The Department for Education (DfE) has today released the findings of research that has examined the impact of the Government's PE and Sport Premium investment for primary schools. The report can be found here.
The findings highlight that 86 per cent of schools reported they are using the premium to up skill and train existing staff. There has also been a large increase in those schools using external sport coaches with an increase 37 per cent to 82 per cent of schools.
Nearly 80 per cent of responding teachers thought that the Premium had increased participation for all children.
Baroness Sue Campbell, Chair of the Youth Sport Trust, said:
The figures released today show extremely encouraging signs that the PE and Sport Premium funding is improving the quality of PE in primary schools and making a real difference to the lives of young people.
High quality PE and sport at primary schools is so important as it can offer a positive first experience of physical activity that helps develop the fundamental movement skills that lead to lifelong participation.
Baroness Campbell also commented:
"This funding is clearly having a positive impact and it is crucial that this continues. Schools should be using the investment in sustainable solutions and I firmly believe that means investing in existing teaching staff or ensuring that staff are developed professionally.
"For those schools that are using this funding to hire in services through external providers within school hours I would urge them to consider how this will continue to benefit them in two, three or four years time - how sustainable is this approach should investment from any source come to an end or if their own staff are not developed in that time?
"These figures do though show the important role that coaches can play in extra-curricular activities with over 90 per cent of schools using them to extend provision outside of the school day. This can not only support school to club links, but also enhances the important role that schools can play in local communities."
Other key findings from the DfE report include:
- 86% of schools reported using the premium to up skill and train existing staff.
- Changes reported by more than two thirds of schools included buying new equipment (76%), providing more extra-curricular activities (74%), and employing a new sports coach (67%).
- 70% per cent of schools reported making changes to who delivered curricular PE lessons as a result of the funding.
- Of those who had made changes to their curricular PE staffing, the use of external sport coaches had increased from 37 per cent to 82 per cent of schools, and the use of specialist PE teachers had increased from 22 per cent to 54 per cent of schools. The use of School Sport Partnerships Co-ordinators had also increased from 9 per cent to 29 per cent of schools.
- 64% per cent of schools reported making changes to who delivered their extra-curricular PE and sport as a result of the premium. Of those who had, the use of external sport coaches had increased from 56 per cent to 91 per cent of schools; and the use of specialist PE teachers from 26 per cent to 47 per cent of schools.

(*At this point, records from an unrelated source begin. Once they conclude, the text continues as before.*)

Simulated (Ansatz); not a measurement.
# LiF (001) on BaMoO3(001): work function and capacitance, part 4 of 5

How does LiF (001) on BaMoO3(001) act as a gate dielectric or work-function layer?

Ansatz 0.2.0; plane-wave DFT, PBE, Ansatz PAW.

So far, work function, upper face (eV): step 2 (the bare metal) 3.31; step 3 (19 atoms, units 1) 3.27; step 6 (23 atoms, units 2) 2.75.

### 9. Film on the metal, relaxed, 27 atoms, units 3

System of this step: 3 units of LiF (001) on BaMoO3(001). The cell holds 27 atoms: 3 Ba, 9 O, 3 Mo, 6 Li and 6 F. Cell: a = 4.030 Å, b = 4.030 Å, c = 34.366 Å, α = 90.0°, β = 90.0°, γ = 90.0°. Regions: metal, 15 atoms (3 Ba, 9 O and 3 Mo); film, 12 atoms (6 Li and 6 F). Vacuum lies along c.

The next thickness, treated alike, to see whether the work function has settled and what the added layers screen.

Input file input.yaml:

- The vast majority of schools (91%) reported that due to the funding there had been an increase in the quality of PE teaching, with 9 per cent reporting it had stayed the same.
Sixty-seven per cent of schools reported offering a wider range of sports during curricular time whilst 77 per cent reported doing so during extra-curricular time. On average an additional three sports were offered in both curricular and extra-curricular time compared to the year prior to the premium.